Published on Press-Telegram 6/14/2008
LONG BEACH – A city study on possible changes to the breakwater, which protects Long Beach's coast but also reduces waves to a ripple, may soon get under way.
The City Council on Tuesday will consider approving a contract of up to $100,000 with Long Beach firm Moffatt and Nichol to conduct the reconnaissance study. The study would examine whether there is a federal interest in reconfiguring the breakwater, a move that potentially could improve water quality along the coast, according to a city report.
Also Tuesday, the council will consider supporting changes to a state Assembly bill that would give local governments more say in where sex offenders may live and will discuss a recently released audit that outlines financial problems facing the Long Beach Museum of Art.
The council meets at 5 p.m. at City Hall, 333 W. Ocean Blvd.
The future of the breakwater has been a contentious issue in Long Beach for years.
The breakwater was built in the 1940s to protect the Port of Long Beach and the now-closed Long Beach Naval Base, but some people say it came at the detriment of the city's beaches.
Proponents of altering the breakwater say it traps pollution from the Los Angeles River and eliminates waves at the beaches.
Opponents say removing all or part of the breakwater could erode the shoreline and put homes and lives at risk from flooding, especially on the Alamitos Bay Peninsula.

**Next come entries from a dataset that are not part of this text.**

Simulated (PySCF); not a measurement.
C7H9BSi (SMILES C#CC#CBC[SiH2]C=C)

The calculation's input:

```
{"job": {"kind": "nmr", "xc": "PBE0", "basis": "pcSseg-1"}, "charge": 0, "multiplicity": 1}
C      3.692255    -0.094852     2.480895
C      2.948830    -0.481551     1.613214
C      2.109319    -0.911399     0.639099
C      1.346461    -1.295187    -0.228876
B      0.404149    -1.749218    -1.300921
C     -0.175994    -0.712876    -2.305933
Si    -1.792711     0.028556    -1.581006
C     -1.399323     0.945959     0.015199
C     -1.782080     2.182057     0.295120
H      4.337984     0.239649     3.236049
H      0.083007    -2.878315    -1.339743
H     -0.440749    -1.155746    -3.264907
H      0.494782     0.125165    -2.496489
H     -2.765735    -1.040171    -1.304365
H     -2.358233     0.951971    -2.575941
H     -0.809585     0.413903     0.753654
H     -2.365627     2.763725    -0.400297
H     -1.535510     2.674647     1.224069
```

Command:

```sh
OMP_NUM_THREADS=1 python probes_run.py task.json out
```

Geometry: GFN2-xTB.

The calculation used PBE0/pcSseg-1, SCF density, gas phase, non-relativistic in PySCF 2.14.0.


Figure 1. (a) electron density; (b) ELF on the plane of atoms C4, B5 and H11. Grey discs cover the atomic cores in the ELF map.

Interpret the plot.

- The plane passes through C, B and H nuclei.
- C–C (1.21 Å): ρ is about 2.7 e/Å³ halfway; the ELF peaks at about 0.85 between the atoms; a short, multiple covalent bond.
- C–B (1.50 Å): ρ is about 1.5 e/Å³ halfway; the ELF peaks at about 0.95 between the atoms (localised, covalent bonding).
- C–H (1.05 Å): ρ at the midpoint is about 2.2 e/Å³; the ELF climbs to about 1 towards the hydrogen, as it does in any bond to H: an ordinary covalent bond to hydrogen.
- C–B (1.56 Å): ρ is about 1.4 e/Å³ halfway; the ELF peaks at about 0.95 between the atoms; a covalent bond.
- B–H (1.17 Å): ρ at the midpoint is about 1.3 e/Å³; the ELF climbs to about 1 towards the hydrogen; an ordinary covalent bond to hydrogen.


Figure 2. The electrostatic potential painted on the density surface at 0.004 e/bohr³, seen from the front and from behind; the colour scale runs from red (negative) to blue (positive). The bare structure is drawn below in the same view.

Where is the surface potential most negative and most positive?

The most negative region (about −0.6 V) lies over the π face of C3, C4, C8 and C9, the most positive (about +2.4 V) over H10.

"We're not advocating recklessly taking down the breakwater and endangering lives or property," said proponent Robert Palmer, chairman of the Long Beach chapter of the
Surfrider Foundation. "It's about bringing back the waves and revitalizing our beach."
But Rick Brizendine, a board member for the Peninsula Beach Preservation Group, said Long Beach's coastal pollution has more to do with the Los Angeles River than the breakwater. The council shouldn't misspend money on the reconnaissance study, he said.
"We would rather see the dollars spent on eliminating the source of the pollution," Brizendine said.
The council voted last July to fund the reconnaissance study, which the city will do with money from the largely oil-revenue-supported Tidelands Fund.
However, the city may be able to pay for half of the study with a $50,000 grant that it has received from the California Coastal Conservancy, a city report says. That grant funding is contingent upon a $30,000 federal appropriation from Congress for the Army Corps of Engineers to formally accept and review the city's study, the report says.
The study is expected to take nine months to a year to complete and is only the first of many steps that would be required to reconfigure the breakwater.
If the Corps of Engineers agrees to review the study and determines there is a federal interest, then the next step would be the completion of a more in-depth feasibility study.